The bit pattern of -1 looks like 0xFFFFFFFFFFFFFFFF in hex, for 64 bit types. Thus if you print it as an unsigned variable you will see the largest value an unsigned 64 bit variable can hold, i.e. 18446744073709551615.

When bit shifting we don't care what a value means in this case, i.e. it doesn't matter if the variable is signed or unsigned it is treated the same way (shifting all bits one step to the right in this case).

You can use:

static inline pack_t lshift_fix64(pack_t shiftee, short_idx_t shifter){
  return (shiftee << shifter) & (-(shifter < 64));
}

for such a trick,

(-(shifter < 64)) == 0xffff ffff ffff ffff

if shifter < 64 and

(-(shifter < 64)) == 0x0

otherwise.

When you shift a value by more bits than word size, it usually gets shifted by mod word-size. Basically, shifting it by 64 means shifting by 0 bits which is equal to no shifting at all. You shouldn't rely on this though as it's not defined by the standard and it can be different on different architectures.

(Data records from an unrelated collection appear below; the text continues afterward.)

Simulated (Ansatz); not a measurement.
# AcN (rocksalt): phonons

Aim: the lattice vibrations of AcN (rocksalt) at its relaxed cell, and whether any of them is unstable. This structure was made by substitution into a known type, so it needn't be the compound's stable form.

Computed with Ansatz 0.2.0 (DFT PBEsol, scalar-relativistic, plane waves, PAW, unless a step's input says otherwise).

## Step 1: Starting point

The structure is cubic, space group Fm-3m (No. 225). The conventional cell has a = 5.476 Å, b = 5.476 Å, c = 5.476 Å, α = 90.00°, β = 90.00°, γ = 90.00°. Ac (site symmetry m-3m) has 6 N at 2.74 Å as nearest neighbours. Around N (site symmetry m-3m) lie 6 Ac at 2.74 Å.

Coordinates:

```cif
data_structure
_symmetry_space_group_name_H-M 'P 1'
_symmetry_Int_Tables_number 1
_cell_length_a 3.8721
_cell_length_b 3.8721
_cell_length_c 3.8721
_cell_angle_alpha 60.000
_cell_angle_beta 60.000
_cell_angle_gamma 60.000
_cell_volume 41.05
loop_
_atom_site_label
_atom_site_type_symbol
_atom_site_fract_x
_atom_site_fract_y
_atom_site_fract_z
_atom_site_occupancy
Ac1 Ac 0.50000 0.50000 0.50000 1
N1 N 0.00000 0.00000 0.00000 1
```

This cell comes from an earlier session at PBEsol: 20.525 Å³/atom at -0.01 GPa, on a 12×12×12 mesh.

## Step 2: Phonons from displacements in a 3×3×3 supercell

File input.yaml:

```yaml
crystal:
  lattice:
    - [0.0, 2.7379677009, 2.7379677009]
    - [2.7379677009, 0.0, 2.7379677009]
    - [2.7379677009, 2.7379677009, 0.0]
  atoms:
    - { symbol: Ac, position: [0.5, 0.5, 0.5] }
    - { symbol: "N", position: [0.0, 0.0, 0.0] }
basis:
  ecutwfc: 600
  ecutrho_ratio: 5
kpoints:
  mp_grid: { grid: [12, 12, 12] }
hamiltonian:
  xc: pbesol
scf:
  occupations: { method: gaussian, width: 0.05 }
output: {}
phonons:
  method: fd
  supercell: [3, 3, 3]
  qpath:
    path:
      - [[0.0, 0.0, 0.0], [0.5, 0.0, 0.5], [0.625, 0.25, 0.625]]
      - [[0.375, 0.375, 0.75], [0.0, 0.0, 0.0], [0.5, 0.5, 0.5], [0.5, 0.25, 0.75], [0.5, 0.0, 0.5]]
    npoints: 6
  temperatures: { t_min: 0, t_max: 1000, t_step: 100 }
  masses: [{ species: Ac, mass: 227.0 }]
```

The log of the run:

Another trap for the unwary: I know this is an old thread, but I came here looking for help. I got caught out on a 64 bit machine using 1<<k when I meant 1L<<k; no help from the compiler in this case :(

well, you are shifting one too many times. you are shifting from 0 to 64 inclusive which is a total of 65 times. You generally want:

for(int i=0; i < 64; i++)
    ....

Shifting a number a number of bits that is equal to or larger than its width is undefined behavior. You can only safely shift a 64-bit integer between 0 and 63 positions.